In the tropics, one has to learn to live with critters; rats and mice scurry around, especially at night, and cockroaches are ubiquitous. Years ago in Belize, a cockroach nibbled away at -- and destroyed -- the seal on my mask (the dive operator swore it was a roach) and at Indonesia's Kungkungan Bay Resort, Ann McGrath (Alexandria, VA) reported that one of her diving friends left her silicone mask outside overnight in a mesh bag. Next morning, the mask was badly chewed, probably by a rat, based on the teeth marks. The mask had just enough skirt left to be usable, which was a good thing, as it was a prescription mask and McGrath's pal didn't have a backup. Of course, "There's a Cockroach in My Regulator" is a true story, one of many in my book of Undercurrent tales, which you can buy at

Leave your traveler's checks at home. No one
wants them -- not restaurants, not resorts.
One reader found out in the Philippines
that banks don't even exchange them.

Cyclone Season

Smart North American divers are savvy about hurricane season, and make their travel plans with the June-November window in mind. The bigger blows tend to come in September and October, which makes trips to the Caymans, Belize, Cozumel and the Bahamas more risky. During that time of year, many divers steer farther south to Bonaire and Tobago, which are below the hurricane belt. But what about typhoon season in the South Pacific? In reading reports over the years from fellow divers who head to the Philippines and other South Pacific destinations, it seems they often don't consider the risk of cyclones, which usually develop May to October (although the big 2013 hit of Typhoon Haiyan was in November, so the season now seems extended).
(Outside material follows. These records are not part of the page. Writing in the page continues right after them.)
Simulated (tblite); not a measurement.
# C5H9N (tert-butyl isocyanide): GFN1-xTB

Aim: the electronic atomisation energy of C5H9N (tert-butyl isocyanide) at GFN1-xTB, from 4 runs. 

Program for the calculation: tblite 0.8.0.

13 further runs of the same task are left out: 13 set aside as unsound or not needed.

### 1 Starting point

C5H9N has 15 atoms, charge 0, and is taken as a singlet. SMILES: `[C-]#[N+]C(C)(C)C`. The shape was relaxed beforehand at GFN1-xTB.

In November, Linda Rutherford (Montara, CA) was at Crystal Blue Resort in Anilao, Philippines, and reports that "the 'super-typhoon' just passed by yesterday. The typhoon went south of us, and we are on the west coast, not the east, where they got a direct hit with 200-mile-an-hour winds. Due to heavy rain for 24 hours yesterday, we skipped diving. After that, our guide selected spots that would be least likely to have rain-runoff, the tiny offshore islands . . . The best time to go to the Philippines is said to be in April and May. November is described as the second best time to go (July to October are rainy) but based on this typhoon, you should avoid early November here."

In researching your trips, consider the damage recent typhoons have wrought. In Fiji, Mark Rosenstein (Cambridge, MA), was on board the Nai'a in October and notes, "A typhoon went through Fiji last spring and damaged the coral in some shallow sites. Yet six months later, there is already visible regrowth and hope that in a couple of years most of these pinnacle tops and shallow coral gardens will have complete coverage. No worry, there are still plenty of places that look great." One advantage of a liveaboard over a resort: you can get to undamaged sites.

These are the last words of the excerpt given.